Slurm Jobs Array¶
Job arrays are a convenient way to submit and manage large numbers of similar jobs quickly. Job arrays are particularly useful when running similar jobs, such as performing the same analysis with different inputs or parameters.
There are several ways to define job arrays, such as specifying the range of indices or providing a list of indices in a file. Slurm also offers various features to manage and track job arrays, such as options to simultaneously suspend, resume, or cancel all jobs in the array.
Note
50 is the maximum number of jobs allowed to be run at once per user-account.
Job Array Examples¶
The most basic configuration for a job array is as follows:
#!/bin/bash
#SBATCH --partition=short
#SBATCH --job-name=job-array-example
#SBATCH --output=out_array_%A_%a.out
#SBATCH --error=err_array_%A_%a.err
#SBATCH --array=1-6
This command runs the same script six times using Slurm job arrays. Each job array has two additional environment variable sets. SLURM_ARRAY_JOB_ID
(%A
) is set to the first job ID of the array, and SLURM_ARRAY_TASK_ID
(%a
) is set to the job array index value. Both the SLURM_ARRAY_JOB_ID
(%A
) and SLURM_ARRAY_TASK_ID
(%a
) are referenced when naming outputs in the example so they are not overwritten when a “task” (i.e., one of the executions of the script through the job array) finishes.
Tip
Generally, we want to pass the SLURM_ARRAY_TASK_ID
as an argument for our script. If you are using R, you can retrieve the former using task_id <- Sys.getenv("SLURM_ARRAY_TASK_ID")
. If you are using job arrays with Python, you can obtain the task ID using the following:
import sys
taskId = sys.getenv('SLURM_ARRAY_TASK_ID')

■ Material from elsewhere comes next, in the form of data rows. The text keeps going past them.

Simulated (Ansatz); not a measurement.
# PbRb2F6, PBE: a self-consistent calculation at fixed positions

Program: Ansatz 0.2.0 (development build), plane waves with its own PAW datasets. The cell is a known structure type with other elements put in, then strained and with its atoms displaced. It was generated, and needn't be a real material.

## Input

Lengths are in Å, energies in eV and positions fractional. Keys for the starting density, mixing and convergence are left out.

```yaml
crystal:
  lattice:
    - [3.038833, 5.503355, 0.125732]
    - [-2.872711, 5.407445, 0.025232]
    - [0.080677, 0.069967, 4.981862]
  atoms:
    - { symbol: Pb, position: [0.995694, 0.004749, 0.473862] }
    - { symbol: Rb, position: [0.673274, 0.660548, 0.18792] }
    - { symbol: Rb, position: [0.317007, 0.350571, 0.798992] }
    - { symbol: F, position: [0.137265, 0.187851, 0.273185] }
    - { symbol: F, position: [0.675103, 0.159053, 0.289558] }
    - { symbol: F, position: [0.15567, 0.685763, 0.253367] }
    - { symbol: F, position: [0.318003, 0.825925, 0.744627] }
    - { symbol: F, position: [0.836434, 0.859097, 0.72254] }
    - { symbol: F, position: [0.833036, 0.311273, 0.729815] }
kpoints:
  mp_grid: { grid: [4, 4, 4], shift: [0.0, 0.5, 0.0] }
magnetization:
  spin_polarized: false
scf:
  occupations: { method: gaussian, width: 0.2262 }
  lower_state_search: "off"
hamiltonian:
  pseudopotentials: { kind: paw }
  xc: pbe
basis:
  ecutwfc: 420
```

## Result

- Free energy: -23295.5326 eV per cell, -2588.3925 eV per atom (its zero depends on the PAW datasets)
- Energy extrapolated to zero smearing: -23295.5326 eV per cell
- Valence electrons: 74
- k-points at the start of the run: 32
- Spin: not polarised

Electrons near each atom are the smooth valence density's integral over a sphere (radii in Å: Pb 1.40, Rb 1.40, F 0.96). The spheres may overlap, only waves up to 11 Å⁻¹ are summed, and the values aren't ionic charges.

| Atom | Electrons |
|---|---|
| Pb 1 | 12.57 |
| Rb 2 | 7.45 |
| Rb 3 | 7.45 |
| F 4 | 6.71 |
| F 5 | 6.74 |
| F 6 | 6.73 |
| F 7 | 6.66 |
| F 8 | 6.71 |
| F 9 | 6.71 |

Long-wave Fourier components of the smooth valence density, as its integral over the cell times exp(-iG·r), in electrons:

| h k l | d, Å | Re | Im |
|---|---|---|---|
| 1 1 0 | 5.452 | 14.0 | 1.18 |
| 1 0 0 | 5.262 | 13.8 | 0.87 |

Resource Allotment in Job Arrays¶
When submitting an array and setting its size with many dimensions, please use the %
symbol to indicate how many jobs run simultaneously. When you specify the memory, number of nodes, number of CPUs, or other specifications, they will be applied to each job for the array. For example, the following code specifies an array of 600 jobs, with 20 jobs running at a time:
#!/bin/bash
#SBATCH --partition=short
#SBATCH --job-name=job-array-example
#SBATCH --output=out-array_%A_%a.out
#SBATCH --error=err-array_%A_%a.err
#SBATCH --array=1-600%20
#SBATCH --mem=128G
#SBATCH --nodes=2
Slurm will submit 20 jobs to run simultaneously with each job, represented by a task ID, using the allocated resources for the submission of 2 nodes and 128 GB of RAM.
Job arrays are used for embarrassingly parallel jobs. If your job executed at each job ID does not use any multi-threading libraries, you can use the following header to avoid wasting resources:
#!/bin/bash
#SBATCH --partition=short
#SBATCH --job-name=jarray-example
#SBATCH --output=out/array_%A_%a.out
#SBATCH --error=err/array_%A_%a.err
#SBATCH --array=1-600%50 # 50 is the maximum number
#SBATCH --ntasks=1
#SBATCH --cpus-per-task=1
#SBATCH --mem-per-cpu=2G ## debug prior to know how much RAM
Job Arrays from Commmand Line¶
You can launch job arrays from the sbatch submission on the command line as follows:
sbatch --array=<indexes> [options] script_file
Indexes can be listed as 1-5
, =1,2,3,5,8,13
(i.e., each index listed), or 1-200%5
(i.e., produce a 200 task job array with only 5 tasks active at any given time).